Lots of small seatrout caught last week. It’s possible to catch keepers when you’re catching undersized seatrout but it will takes lots of bait. The alternative to fishing with shrimp is put a DOA shrimp under a popping cork. You should get plenty of bites! Small jack crevalles and ladyfish can be found in tidal creeks close to the beach front. Redfish action is mostly large fish. Redfish numbers aren’t concentrated but good action can found if you can get these fish to bite and they don’t break off. The seatrout bite is good. Those fishing soft plastics will eliminate lots of trash fish.

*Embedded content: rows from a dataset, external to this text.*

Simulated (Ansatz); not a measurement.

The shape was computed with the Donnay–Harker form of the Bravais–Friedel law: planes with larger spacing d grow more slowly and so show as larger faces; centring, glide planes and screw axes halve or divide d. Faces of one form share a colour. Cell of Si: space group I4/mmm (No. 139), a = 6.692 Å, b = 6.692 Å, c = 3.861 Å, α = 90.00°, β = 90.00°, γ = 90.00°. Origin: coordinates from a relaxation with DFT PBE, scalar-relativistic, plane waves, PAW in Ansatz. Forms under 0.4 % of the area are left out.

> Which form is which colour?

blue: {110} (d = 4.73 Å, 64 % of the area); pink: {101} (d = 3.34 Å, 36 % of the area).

Shark action continues to heat up! Lots of 30″ atlantic sharp nose can be found long sand bars as well larger sharks. Some mystery crashes that could be large black tip or spinner sharks or even giant rays or tarpon. Whatever they are they are large! Most of bait in the sounds is medium sized menhaden. Whiting are still biting but the bite has slowed dramatically. Small brown shrimp are showing up but throwing a cast net can be problematic. If you haven’t caught any shrimp in a few casts more casting could be a futile. Brown shrimp are moving it and will be more plentiful in coming days. Lots of fishermen are hitting the water with reports of good fishing. Don Adams, Adams Bait Shop reported on Saturday finding shrimp but as soon as he unloaded he had practically sold out. Donnie said he never seen anything like it. The fact that lots of folks are getting out and enjoying the resource is good. On the other hand if your day is dependent on the bait shop you might want to call ahead or dig out your cast. Recently on two separate occasions while fishing with Miss Judy a couple casts resulted in plenty of mullet.. The mullet are about 4 to 5 inches in length. A great size for fishing! Mullet are fast swimmers so loading the boat in one or two takes a little luck but it can be done. A veteran angler reports that he’s catching large roe seatrout on mud minnows. He’s releasing most of his fish. This fisherman says pay attention when you’re casting you might see thousands of tiny minnows scattering . He calls these tiny minnows “fry”. They might be immature glass minnows Whatever they are this fisherman believe seatrout are keying on this bait. Since fishing a glass minnow for the most part isn’t practical the next best bait would be a mud minnow. A down side to fishing mud minnows is the cut offs from small blue fish. That said a mud minnow is a great bait for seatrout, flounder and redfish!
With hot days the water can look cloudy due an algae bloom. The water close to the beaches looks very clean with visibility several feet maybe four or more feet. For these waters that’s very clean water. Shark bite is crazy! Like most fishing it’s all about the current finding the currents they like. In general those places with slow or no current will have less shark action. Areas with good current and structure are the best. Structure can be sand bars, gaps in the sand bars, edges of sand bars to name a few. The best bite can be achieved by moving or sliding your bait. This small movement is saying to the shark hey look at me. When a shark bite is on a fisherman can miss a fish, reel , miss again, then stop your bait practically at your boat to have a fish engulf your bait almost as if was on cue! Developing proper technique for sharks is much like seatrout just more intense! A fishermen will experience intense tugs that will be hard to replicate in years of fishing. Many will down play a shark. The thought is a serious angler would not fish for a shark. This is far from correct. The fight is about as good as could expect on light tackle. They can hurt you and your tackle. They are obliging in that if you miss one next is coming along. Electrically storms and abrupt changes in salinity can send these creatures to the depths or back to the ocean. With conservation in mind always treat these fish with respect. Handle as carefully as possible. One careless move can cost. Some fish are best not even handled. There are alpha fish. Size is not the determinant in whether to handle a fish. Sometimes if the fish is hooked deeply or it is too aggressive then cut the leader as close to the hook as possible and move on. There are certain rigs and tackle I prefer that will have to wait for another day.
As days heat up try to fish either early in the morning or late in the afternoon. Tidal creek and marshy areas can be miserably when things heat up. Add to the heat and humidity black flies and you a miserable combination. The best bet when conditions are hot and buggy is pull your anchor and turn the air conditioning. In other words crank the throttle down and get some air flowing.
Tides will be the negative range heading into the weekend. Fishermen should be able to manage. If fishing around the change of the tide, midday. Anticipate condition to hot and plan accordingly.